You may have heard the popular theory that the poorest or least educated among us are the ones that eat the most fast food, but you would have been misled.
Rodale News reports on a recent study released by the University of California-Davis that found that most fast-food eaters are considered “middle-income” Americans: i.e., those families of four who are living off of incomes of $50,000-$75,000 each year.
In a comment by the study’s lead author J. Paul Leigh, professor of public health sciences at UC–Davis and a specialist in health economics, he noted:
“Low prices, convenience, and free toys target the middle class—especially budget-conscious, hurried parents—very well,” he said, adding that the fast-food industry attracts the middle class by locating restaurants right off freeways in middle-income areas and by offering food with broad appeal. He also found that people who work long hours were more likely to hit the drive-thru…

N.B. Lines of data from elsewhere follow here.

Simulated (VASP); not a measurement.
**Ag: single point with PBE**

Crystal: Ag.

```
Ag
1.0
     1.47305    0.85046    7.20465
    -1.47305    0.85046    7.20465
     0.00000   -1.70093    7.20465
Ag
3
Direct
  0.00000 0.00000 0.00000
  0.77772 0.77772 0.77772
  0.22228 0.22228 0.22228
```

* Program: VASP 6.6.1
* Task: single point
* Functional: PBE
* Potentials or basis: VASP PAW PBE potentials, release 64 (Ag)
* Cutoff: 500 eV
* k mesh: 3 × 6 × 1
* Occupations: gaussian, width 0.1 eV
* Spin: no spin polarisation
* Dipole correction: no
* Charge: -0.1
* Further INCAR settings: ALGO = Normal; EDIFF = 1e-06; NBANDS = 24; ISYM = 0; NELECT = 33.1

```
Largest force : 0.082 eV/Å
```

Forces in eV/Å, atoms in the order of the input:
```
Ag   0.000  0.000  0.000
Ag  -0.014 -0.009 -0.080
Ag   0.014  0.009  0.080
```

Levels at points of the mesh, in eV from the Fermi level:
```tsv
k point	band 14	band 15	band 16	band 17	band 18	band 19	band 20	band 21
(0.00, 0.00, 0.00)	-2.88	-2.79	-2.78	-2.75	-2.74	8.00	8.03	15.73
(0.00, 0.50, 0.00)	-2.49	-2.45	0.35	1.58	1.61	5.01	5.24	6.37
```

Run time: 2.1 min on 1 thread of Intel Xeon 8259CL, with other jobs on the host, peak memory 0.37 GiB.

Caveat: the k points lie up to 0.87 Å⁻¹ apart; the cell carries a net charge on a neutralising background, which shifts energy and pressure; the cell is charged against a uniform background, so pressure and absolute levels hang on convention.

As an aside, I’m amazed that supporting a family of four on an annual income of $50,000 could possibly still be classified as “middle class” anymore. Really? Who makes these classifications? Have they themselves ever tried to support four people on about $2,000/ month? Is this kind of hand-to-mouth existance what we think of when we think of “middle class”? I met a professor from the University of Denver last fall who was doing a study on bankruptcy and how people recover after filing for a bankruptcy. His results were showing him, in his words, that “most people are just a fender-bender away from complete financial ruin.”
This report shows us that the American “middle class” is overworked, stressed, underpaid, and mal-nourished by fast food in a lifestyle that demands speed and convenience in everything in order just to survive, including our essential task of procuring nourishment. Is this the life of the future we envisioned?